The Emerging IT
Skills Shortage
Creating a Talent Readiness
Strategy
By Tom Casey, Eric Seubert
and Tim Donahue
While the global downturn is a sobering reality, it would be in the best interests of CIOs
to resist the perception that, despite layoffs, there is an abundance of available IT talent.
To do so, would deny the previous, current and future state compelling evidence that
there will be a paucity of available domain resources.
The horizon for the next 20 years indicates that talent for critical IT positions will be
scarce. This counterintuitive situation is a complex one, arising from a number of factors
with no easy remedy in sight.
The Dynamics within the IT Domain
First, the IT employment picture is robust when compared to the general job market.
The National Association of Computer Consultant Businesses recently reported that IT
employment in the United States dropped by nearly 1 percentage point – the largest
one-month decline in nearly three years. Even so, the NACCB’s IT Employment Index
shows that IT employment was still up 2.1% over the previous year. The IT job market
remains brighter than the general job market in a year-by-year comparison. This
circumstance is unlikely to change dramatically.

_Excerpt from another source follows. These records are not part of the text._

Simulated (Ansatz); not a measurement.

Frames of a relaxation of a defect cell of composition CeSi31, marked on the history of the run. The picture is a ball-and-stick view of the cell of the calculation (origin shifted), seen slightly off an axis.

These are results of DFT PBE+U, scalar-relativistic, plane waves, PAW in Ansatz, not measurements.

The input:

Secondly, when there are layoffs in IT, some of those who have lost their job will choose
to seek “second careers” outside of IT never return to IT. The lure of an IT career will
have diminished due to the alternative opportunities that will present themselves for
technically trained managers. This portends scarcity when the economy rebounds and
organizations need to replenish resources. In addition, those recently left jobless who
choose to remain in IT may be tempted to pursue roles that either wouldn’t ordinarily
interest them or are beyond their skills and experience. This mismatch of skills and
aspirations will require careful supply and demand navigation by CIOs. Moreover as the
function reinvents itself looking towards a balance between IT and Business-related
competencies, the criticality of the shortage will be more in evidence.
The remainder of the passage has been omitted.